Japan’s nuclear industry faces tougher safety norms and higher costs for new plants, but blasts and radiation leaks at a quake-crippled complex won’t soon displace nuclear from its key role in the nation’s energy mix.
Less clear is whether the Japanese government will scale back a 2030 goal of boosting nuclear power generation to half of national electricity output from about 30 percent now, a target that could come under pressure.
Chugoku Electric Power Co said on Tuesday it would put on hold steps to build a new nuclear plant, plans for which had begun in 2009, despite decades of resistance from local residents.
Safety reviews, tougher and costlier design standards and likely longer approval steps in quake and tsunami-prone Japan, as well as an expected surge in public opposition to new plants could lead to further delays, analysts say.
This could boost investment in gas-fired and cleaner coal power plants and renewables.
“A single big accident can entirely change the trend for nuclear power plants,” said Kuniharu Miyachi, an analyst at Nomura Securities Co in Tokyo.
“The latest development poses a turning point — demand will naturally rise for highly efficient thermal power,” he said, referring to combined-cycle gas turbine (CCGT) and integrated gasification combined cycle (IGCC) coal plants, for example.
These are cheaper and quicker to build, but could pump out a substantial rise in greenhouse gas emissions.
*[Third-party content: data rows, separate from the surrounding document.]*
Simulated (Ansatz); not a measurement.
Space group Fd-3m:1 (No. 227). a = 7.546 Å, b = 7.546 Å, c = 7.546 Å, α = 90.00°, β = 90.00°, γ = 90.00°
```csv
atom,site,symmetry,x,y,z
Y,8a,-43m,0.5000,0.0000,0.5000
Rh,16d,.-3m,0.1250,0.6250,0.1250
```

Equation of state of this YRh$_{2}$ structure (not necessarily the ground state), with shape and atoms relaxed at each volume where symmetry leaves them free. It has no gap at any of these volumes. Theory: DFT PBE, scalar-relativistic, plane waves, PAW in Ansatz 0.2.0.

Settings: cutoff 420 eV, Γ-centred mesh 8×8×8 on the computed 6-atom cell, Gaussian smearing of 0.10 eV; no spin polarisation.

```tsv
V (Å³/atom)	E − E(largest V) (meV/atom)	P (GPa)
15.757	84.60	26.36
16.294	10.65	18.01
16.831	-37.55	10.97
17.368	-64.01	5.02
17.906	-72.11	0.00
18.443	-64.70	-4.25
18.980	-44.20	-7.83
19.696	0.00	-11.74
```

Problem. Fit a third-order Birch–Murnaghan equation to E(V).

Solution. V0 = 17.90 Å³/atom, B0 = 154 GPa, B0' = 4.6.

In Japan, building a CCGT plant costs about half the price of an IGCC power station, on a long-run marginal cost basis over an asset life of 30 years.
The gas plant also has a thermal efficiency of 57 percent compared with about 40 percent for the coal plant, according to a ThomsonReuters report.
A fire broke out on Wednesday at the six-reactor Fukushima Dai-ichi nuclear power plant owned by Tokyo Electric Power Co, Asia’s No. 1 utility and winds have carried low levels of radiation into Tokyo in a crisis that has heightened safety fears over nuclear plants.
“There’s clearly going to be a review and there are clearly going to be probably further design assessments of some of these plants,” said Fiona Reilly, head of nuclear services for global law firm Norton Rose, which specializes in the areas of energy, infrastructure and commodities.
“I don’t think Japan will ever stop having nuclear,” she said from London. “There will still be investors.”
However, she said new plants would have to be designed to meet even tougher seismic standards after the magnitude 9.0 quake and ensuing tsunami on Friday last week.
The crisis has exposed how other plants in Japan and elsewhere could be vulnerable and shows the global dilemma of where and how to build nuclear power stations.
“It is inevitable that confidence in nuclear power declines,” said Tsutomu Toichi of the Institute of Energy Economics of Japan.
“Japan’s nuclear renaissance, as a best-option scenario, in terms of economy, environment and energy, has deadlocked, due to the Fukushima accident,” said Yu Shibutani, director of Energy Geopolitics Ltd of Japan.
The views of people living in the vicinity of nuclear plants must be weighed, said Hideyuki Ban of the Citizens’ Nuclear Information Center in Tokyo.
The International Atomic Energy Agency, in a draft of new safety standards last year, recommended nuclear power plants be located more than 10km from the sea or ocean shoreline, or more than 1km from a lake or fjord shoreline; or at an elevation of more than 50m from the mean water level.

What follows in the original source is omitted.